“You’d think the plants would just adapt to give up,” Michael answers nonchalantly. It is our third wedding anniversary and nearly eight years of loving each other.
We’re celebrating with a hike up Brady Bluff in Trempeleau, WI. On our way down, we come across a patch of poison ivy taller than my legs. We reminisce on a few years ago when we were canoeing down the river and pulled over for the night to pitch our tent. It was early October and the fall colors were in their prime. We woke up itching like crazy and realized that we had pitched our tent in a field of red bushes- a poison ivy patch. We hadn’t recognized the plant in it’s bright red color, a drastic change from the waxy green color it possessed just weeks before. We had rashes up and down our legs for weeks.
Nature adapts gracefully, even amidst this world of rapid change. We Minnesotans all know the story. Our world is white and frozen for what feels like forever. Somehow, summer happens just months afterward with the return of our wild animals, prairies and forests proliferating with captivating colors and green growth, and the morning sound of a dozen birds trying to out-sing one another. We are just settling in to this paradise when we blink again and find ourselves with a shovel in hand trying to figure out the best way to dislodge our snow sunken vehicle; there are no bird sounds in this scene and no captivating colors except that the neighbor’s dog painted the fresh snow a light yellow. Nature adapts as appropriately as able. Humans adapt slowly; we’re more stubborn. All along, life keeps moving.

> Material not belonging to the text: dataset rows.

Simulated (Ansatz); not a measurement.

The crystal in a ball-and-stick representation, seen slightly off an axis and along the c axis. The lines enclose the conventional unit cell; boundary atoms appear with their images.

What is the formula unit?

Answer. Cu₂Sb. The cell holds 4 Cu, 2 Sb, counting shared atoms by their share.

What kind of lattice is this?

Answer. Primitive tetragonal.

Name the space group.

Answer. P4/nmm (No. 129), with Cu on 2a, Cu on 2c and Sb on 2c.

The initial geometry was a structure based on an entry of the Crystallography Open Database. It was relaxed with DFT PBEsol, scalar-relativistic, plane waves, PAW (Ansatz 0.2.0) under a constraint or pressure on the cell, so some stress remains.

As we hike down this bluff, we stop to gawk at the overwhelming green that surrounds us now. “How do all these plants come back like this, so large and alive, after winters like ours that just kill them off?” I rhetorically wonder aloud. “Yeah, you’d think the plants would just adapt to give up,” Michael answers nonchalantly.
I touch my increasingly round belly. I am 16 weeks pregnant. An influx of thoughts flood my mind. “Thank God these plants have not given up. My baby will get to see these colors, these views; he’ll smell the fresh flowers and feel the living earth… Will he though? Will my child get to know this world like I have? Humans sure have treated Mother Earth like trash. It’s certainly not headed in the right direction. Have we come to the point of no return.. probably. There’s so much consumption and greed; thanks Trump. And what about overpopulation and depletion of resources? Why do we keep having babies anyway? We all die too. Why don’t we adapt to give up? The rest of nature would be better for it.” I sift through all of these thoughts in about two seconds. I take a breath, turn to Michael and audibly say, “That’s how I feel.”
I soon realize that these four spoken words made minimal if any sense and so I explain myself a little further. “I mean that we have no idea what the world will look like or if it will be here, but we’re still having a baby.”
So, if you have wondered what the heck we’ve been up to since my most recent blog three months ago, there it is. We made a baby which required a lot of hard work and long nights. Post baby making, I spent a month or two of my life trapped in what felt like the worst hangover ever: sleeping days away, puking off the side of our boat, and wondering why women all over the world don’t have more of a public outcry about the treachery of trimester one.
I did still go to work and survive smelling all the enhanced smells that come from every human fluid and every human orifice (I am a nurse by the way. I think that is important knowledge here.). I also completed a job interview without puking on my prospective boss and subsequently received the job offer. Yay for us (me and my emesis-free boss). I am now out of that nausea-filled first trimester so you can bet I am no longer sending vomit down the fastest path to New Orleans. I’m sure my boat neighbors are also pleased. Michael and I are continuing to work on “The Wheel House”, our future floating home in Winona. I guess you could say that the pressure is on now that we have to put a roof over the head of a newborn with an ETA of sometime in the dead of winter. If he’s anything like me, he’ll be fashionably late and disorganized. If he’s anything like Michael, he’ll join us wide-eyed and too busy too sleep. Either way, we’re in for it.
Whether it’s Mother Nature who has been sorely mistreated by humankind or humans who have been hurt by circumstance or each other, we do not adapt to give up. We adapt to live as beautifully and hopefully as we can muster.
To the pregnant woman puking off the side of the boat or the silly couple who slept in a patch of poison ivy, there are brighter days ahead. To the father of my baby and my best friend, thank you for being the best part of my days and for feeding me Gatorade and crackers when I wouldn’t get out of bed.
To Baby Boy, you are my hope in a future that I don’t want to give up on. I’m sorry I only fed you simple carbohydrates and applesauce for the first ten weeks of your fetal life but I’m making up for it now; that was a spinach and berry smoothie we ate this morning.. with extra flax seed.
Baby Boy, live simply but boldly. Listen to the world around you; the waters and the trees have a lot to teach you. There are moments to adapt and moments to stand your ground. The trees are especially good at that one. You might not always recognize when the world needs each; just do your best.
Oh, and get to know what poison ivy looks like in all seasons. Trust me on this one; it will save you about three weeks of misery.